159 F. 273 | U.S. Circuit Court for the District of Southern New York | 1907

MARTIN, District Judge.

These two cases which present the same questions were argued together. The merchandise, which consisted of ladies’ hand bags, the component material of chief value being leather, *274and ornamented with beads, was assessed for duty by the collector of the port at 60 per cent, ad valorem under the provisions of paragraph 408 of the Tariff Act of July 24, 1897, c. 13, § 1, Schedule N, 30 Stat. 189 [U. S. Comp. St. 1901, p. 1673]. The importers, protested claiming said merchandise to be properly dutiable at 35 per cent, ad valorem under paragraph 450 of said act (30 Stat. 193 [U. S. Comp. St. 1901, p. 1678]). The Board of General Appraisers overruled the classification of the collector, sustaining the protests of the importers. From this decision the United States appeals.

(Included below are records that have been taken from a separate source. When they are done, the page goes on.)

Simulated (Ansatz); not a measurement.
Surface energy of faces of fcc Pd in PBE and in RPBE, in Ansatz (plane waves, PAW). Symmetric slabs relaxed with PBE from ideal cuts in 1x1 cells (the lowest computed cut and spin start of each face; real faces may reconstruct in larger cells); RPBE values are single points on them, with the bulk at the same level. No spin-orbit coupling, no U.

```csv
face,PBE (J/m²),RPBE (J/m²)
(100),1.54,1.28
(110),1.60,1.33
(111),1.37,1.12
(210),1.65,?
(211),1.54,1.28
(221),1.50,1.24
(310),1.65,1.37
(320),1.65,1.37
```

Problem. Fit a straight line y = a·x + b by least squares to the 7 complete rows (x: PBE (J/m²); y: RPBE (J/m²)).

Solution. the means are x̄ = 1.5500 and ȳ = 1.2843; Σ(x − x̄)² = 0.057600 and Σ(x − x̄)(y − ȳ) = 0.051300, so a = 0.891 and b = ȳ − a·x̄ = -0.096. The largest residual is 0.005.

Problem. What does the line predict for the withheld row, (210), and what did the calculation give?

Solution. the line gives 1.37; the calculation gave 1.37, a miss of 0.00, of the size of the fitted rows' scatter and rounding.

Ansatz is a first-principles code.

The reading of paragraph 408, omitting provisions not applicable to the question here, is thus:

“408. Beads of all kinds, not threaded or strung, thirty-five per centum ad valorem; * * * articles not specially provided for in this act, composed wholly or in part of beads or spangles * * * sixty per centum ad valorem.”

And paragraph 450 with like omissions reads as follows:

“450. Manufactures of leather, finished or unfinished, manufactures of fur, gelatin, * * * or of which these substances or either of them is the component material of chief value, not specially provided for in this act * * * thirty-five per centum ad valorem.”

This paragraph so far as it applies to the case here evidently means articles made of leather, or of which leather is the component material of chief value. But the word “articles” or any word of like meaning seems to have been omitted. The question is which of these two11 paragraphs (408 or 450) is controlling in this case?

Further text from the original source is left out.